Re: [Owlim-discussion] Questions about strange triple insertion rate changes. Sorting does not seem to help.

2011-07-28 Thread Jerven Bolleman

Hi Ivan,

I think its a bit different. There is a much higher uniqueness factor in 
the 650 million dataset. i.e. lots of small "sub graphs: without 
connections between them in comparison the 330 million dataset is much 
more likely to have the same 'po' shared between different 's'.


i.e.

uniref:1 :member uniparc:B
uniref:2 :member uniparc:B
uniref:3 :member uniparc:B

(On average I expect that one 'po' set is shared between 2,5 's')
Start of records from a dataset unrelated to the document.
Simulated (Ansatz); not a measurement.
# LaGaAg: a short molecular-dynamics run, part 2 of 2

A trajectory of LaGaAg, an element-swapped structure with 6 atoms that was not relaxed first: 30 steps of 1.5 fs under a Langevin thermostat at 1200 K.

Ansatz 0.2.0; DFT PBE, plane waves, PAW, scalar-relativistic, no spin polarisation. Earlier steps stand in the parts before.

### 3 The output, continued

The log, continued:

The problem is I can't really easily sort the data such that 'o' or 'p' 
end up being grouped close to each other. In the example above I know 
that there will be a distance in the input file of +/- 100 million 
triples between uniref:1 and uniref:2. In other words input order is 
currently spo instead of pso. So the sort that I implemented on 
1,000,000 statement chunks wont help because it won't move uniref:1 and 
uniref:2 closer together. So the only way to beat this is to increase 
random access speed. However, I don't understand why the cache size has 
such an effect on this dataset. I would have guessed that the 7Gb 
tupleIndexMemory would have been 'enough'. Yet I don't understand why 
15GB would work as the pos.index and pso.index on disk are 19.7 GB in 
combination.


Regards,
Jerven

On 07/28/2011 04:51 PM, Ivan Peikov wrote:

Hi Jerven,

You have arrived at a correct conclusion that it's all about the input triples
order. An optimal (or near-optimal) order of the input triples would be
achieved if they are sorted by predicate and then by subject or object.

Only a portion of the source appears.